Similarly, the temperature data in Table 1 highlights the seasonal variations throughout the year. Karachi, being a coastal city, experiences relatively mild temperatures ranging from 18.61 °C in January to 31.57 °C in June. Islamabad, located in the northern region, has colder winters with temperatures ranging from 10.29 °C in January to 31.31 °C in June. Peshawar follows a similar pattern with temperatures ranging from 8.63 °C in January to 30.89 °C in June. Lahore exhibits a slightly different trend, with temperatures ranging from 11.71 °C in January to 32.64 °C in May. Quetta, situated at a higher altitude, experiences colder temperatures throughout the year. The temperatures range from a low of 8.76 °C in January to a high of 29.62 °C in June. The yearly summary highlights the overall temperature patterns for each city, with Karachi having the highest yearly average temperature of 26.84 °C and Quetta with the lowest at 20.9 °C.
3.2 Simulation software
PVSyst is a widely used software tool for designing, analyzing, and optimizing PV systems [21]. The software offers an array of features to evaluate and simulate system performance. Using sophisticated algorithms, the software simulates PV system performance based on variables such as weather information, module specifications, shading effects, and system losses, providing accurate estimates of energy yield and performance ratio [21, 22].

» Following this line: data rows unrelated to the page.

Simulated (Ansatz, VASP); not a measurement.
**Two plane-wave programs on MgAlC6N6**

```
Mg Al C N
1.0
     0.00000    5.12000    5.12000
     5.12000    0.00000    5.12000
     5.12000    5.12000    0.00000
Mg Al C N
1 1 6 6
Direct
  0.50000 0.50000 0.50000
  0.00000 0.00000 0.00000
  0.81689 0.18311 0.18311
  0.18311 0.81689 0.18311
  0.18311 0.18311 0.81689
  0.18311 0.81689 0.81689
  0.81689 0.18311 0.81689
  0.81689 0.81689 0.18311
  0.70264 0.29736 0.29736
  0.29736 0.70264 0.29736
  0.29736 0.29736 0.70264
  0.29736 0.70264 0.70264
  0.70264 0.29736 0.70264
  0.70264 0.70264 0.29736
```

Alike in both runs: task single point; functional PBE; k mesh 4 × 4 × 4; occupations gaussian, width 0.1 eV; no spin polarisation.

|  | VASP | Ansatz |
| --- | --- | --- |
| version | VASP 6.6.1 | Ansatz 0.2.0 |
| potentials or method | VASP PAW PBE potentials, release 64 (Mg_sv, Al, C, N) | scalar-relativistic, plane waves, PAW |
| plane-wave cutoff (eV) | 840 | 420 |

As depicted in Figure 2, the initial step for PV system simulation involves selecting the system type, either standalone (off-grid) or grid-connected configuration. In this study, a grid-connected configuration was selected. Next, the software requires input of geographical coordinates and local weather data from the user. The details of monthly GHI and ambient temperature are shown in Table 1. Considering orientation factors such as tilt and azimuth angles, PVSyst simulates the system’s performance. For this study, the PV panels are oriented south-facing for both configurations, with a tilt angle equal to the latitude for the fixed tilt configuration. Users then define specific system specifications, including technology type, inverter details, and array design, with losses being integrated into the simulation. PVSyst subsequently models the impact of these parameters on energy production. The software allows users to analyze various configurations by adjusting relevant parameters. The provision of detailed reports and visualizations by PVSyst facilitates a comprehensive assessment of PV potential under different scenarios.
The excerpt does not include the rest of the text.